Saturday, May 31, 2014

Signing on the dotted line

The realtors came by Friday --Amber and Charessa --kind of a tag team effort.

I was still dragging stuff and shoving it out of sight when they pulled up: a piece of outdoor carpet from the porch, a length of water hose that had sat out on the patio since that last time I'd watered the pumpkin patch in October.

A minor selling point. Pumpkins grow like crazy here. Whoever buys this place, if they plant pumpkins and wait out in that pumpkin patch, I feel they have a pretty good chance of meeting The Great Pumpkin, who brings presents to all the good boys and girls.

I tried last year, but I'm sort of an asshole. He passes us by. Sally is still pissed.

Anyway, I probably should have put that up sooner.

"It looks nice," Charessa said. "You've got some flowers and some nice color."

Amber smiled brightly.

I nodded, tried to say something about the roses without mentioning the thorn I'd driven through my knuckle while trimming them back a few days before. I'd had to cut it out of my hand with a Gerber multi-tool that I'd bought myself because I like to believe I have the capacity for self-reliance and a 40 dollar pair of pliers you're supposed to carry everywhere with you is a symbol of that self-reliance.
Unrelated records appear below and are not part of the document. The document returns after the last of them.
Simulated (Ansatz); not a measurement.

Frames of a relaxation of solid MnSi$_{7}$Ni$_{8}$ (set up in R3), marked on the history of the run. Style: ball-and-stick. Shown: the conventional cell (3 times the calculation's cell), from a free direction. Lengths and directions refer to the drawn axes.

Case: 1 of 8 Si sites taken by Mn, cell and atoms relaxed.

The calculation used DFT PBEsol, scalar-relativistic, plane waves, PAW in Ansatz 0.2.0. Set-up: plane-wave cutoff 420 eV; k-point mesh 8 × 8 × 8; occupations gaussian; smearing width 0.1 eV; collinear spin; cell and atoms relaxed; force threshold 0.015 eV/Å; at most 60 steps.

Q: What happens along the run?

Of course, I don't carry them everywhere. They look preposterous hanging on my belt, like a bat utility belt starter kit. Carrying them in my pocket is cumbersome and uncomfortable. They tend to drag shorts down and I can't imagine why I'd want them with a pair of swimming trunks.

So, my self-reliance is stored in a drawer, along with the clippers I use to trim my little dog's nails.

Charessa ambled around the property looking for good angles of the house to shoot with her camera. Amber walked me through the contract.

Amber was who sold me the house in the first place. I went with who I knew. She'd seemed honest back when my ed and I had looked at houses to buy, had told us which ones wouldn't qualify for the kind of loan we could get. She'd been positive and friendly and I've been stressed about selling the place for weeks.

It was pretty painless. We went through a little paperwork. I checked little boxes, which was wrong, and then went back and initialed my name next to different statements and declarations concerning my knowledge of the house. I knew about as much as I knew when I got the place --except of course, I'd thought the property was smaller when I bought it.

My next door neighbor explained that much to me about two months into the mowing season during my first Spring.

"Do you know where the property line is?" She asked and I'd pointed to one place.

She'd shaken her head and pointed quite a ways down further and up.

I recall my actual words.

"Oh, shit."

I only have a push mower. 

The upside was that the blueberry bushes were mine --and the birds'.

Amber got me through the paper work, explained that the contract was for six months, told me about how some people try to cheat the realtor out of their commission toward the end of the contract by getting buyers to wait a few weeks after the contract ended.

There was some sort of a clause in the contract that prevented that, not that I was interested in cheating her out of her rate. My goal is only to get out of the house, pay whatever fees and taxes associated with that and move on to some other place that suits me better, costs me less money and time, and doesn't have any personal baggage.

I agreed to list it at $109,000, which basically does just that.

Anyway, we all hoped I'd be out before six months.